Chickpeas, Artichokes, and Capers in White Wine Tomato Sauce over Polenta


serves 4-6

For the topping:

2 TBSP olive oil

2 shallots, thinly sliced

1/2 tsp fine sea or kosher salt

1 28-oz can diced tomatoes

1 15-oz can artichoke hearts (or 6-8 frozen hearts, thawed), drained and chopped

1/2 cup dry white wine

1 TBSP turbinado

1 tsp dried basil

1/2 tsp dried oregano

1/2 tsp crushed red pepper flakes

2 15-oz cans chickpeas

2 TBSP drained capers

For the polenta (see Note):

1 cup quick-cooking polenta (or grits)

1/2 cup blanched almond meal

1 tsp fine sea or kosher salt

1 tsp freshly cracked black pepper

3 cups unsweetened soy milk

3 cups water

Heat oil in a large skillet over medium heat. Cook shallot and salt for a few minutes, stirring frequently, until shallot turns translucent. Add tomatoes (with liquid), chopped artichoke, wine, turbinado, basil, and oregano. Bring to a steady simmer, cover, reduce heat to medium-low (or lower, as needed) to maintain simmer, and let cook 15 minutes.

Meanwhile, drain and rinse chickpeas. Set aside in a sieve to let drain thoroughly. Measure dry polenta ingredients into a bowl and whisk together.

After the 15 minutes is up, add chickpeas and capers to tomato mixture. Stir, increase heat to medium, and let cook at a strong simmer, uncovered, stirring occasionally, until flavors have melded, 10-15 minutes.

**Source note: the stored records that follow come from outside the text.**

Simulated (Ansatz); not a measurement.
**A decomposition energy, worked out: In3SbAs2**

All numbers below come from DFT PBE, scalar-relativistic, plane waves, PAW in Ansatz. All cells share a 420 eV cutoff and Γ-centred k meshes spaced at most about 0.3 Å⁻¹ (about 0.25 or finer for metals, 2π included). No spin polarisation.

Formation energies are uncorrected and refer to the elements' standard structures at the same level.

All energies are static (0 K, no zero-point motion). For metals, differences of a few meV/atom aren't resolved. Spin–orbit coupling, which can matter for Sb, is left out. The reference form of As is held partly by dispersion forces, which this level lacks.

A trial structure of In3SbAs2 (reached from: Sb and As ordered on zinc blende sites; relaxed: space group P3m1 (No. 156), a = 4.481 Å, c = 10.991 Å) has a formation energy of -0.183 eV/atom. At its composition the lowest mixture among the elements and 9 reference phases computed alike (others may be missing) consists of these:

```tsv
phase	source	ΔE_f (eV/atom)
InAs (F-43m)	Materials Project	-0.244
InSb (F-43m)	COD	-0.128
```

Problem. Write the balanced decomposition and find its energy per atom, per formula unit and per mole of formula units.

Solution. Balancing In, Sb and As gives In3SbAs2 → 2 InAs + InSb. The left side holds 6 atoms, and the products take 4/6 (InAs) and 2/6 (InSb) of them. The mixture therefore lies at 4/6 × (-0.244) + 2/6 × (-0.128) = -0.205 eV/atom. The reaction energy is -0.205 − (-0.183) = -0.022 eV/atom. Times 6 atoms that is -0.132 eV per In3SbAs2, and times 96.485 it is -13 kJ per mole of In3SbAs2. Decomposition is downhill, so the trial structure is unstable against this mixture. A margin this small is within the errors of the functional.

While the tomato mixture finishes, combine soy milk and water in a pot over high heat. When it begins to steam, begin whisking while pouring the dry polenta mixture into the pot in a thin, steady stream, whisking all the while. When all is incorporated, be sure the mixture is bubbling, cover, and reduce heat to low. Cook five minutes, covered, carefully whisking the bubbling mixture well once each minute.

Divide polenta among shallow bowls and top with chickpea-tomato mixture. Serve at once.

Note: because this polenta is served soft, it's best to make only the amount you will need at this serving. The polenta recipe scales down perfectly, so feel free to make a quarter of the recipe to feed one (quite generously), or make the full recipe to feed up to six.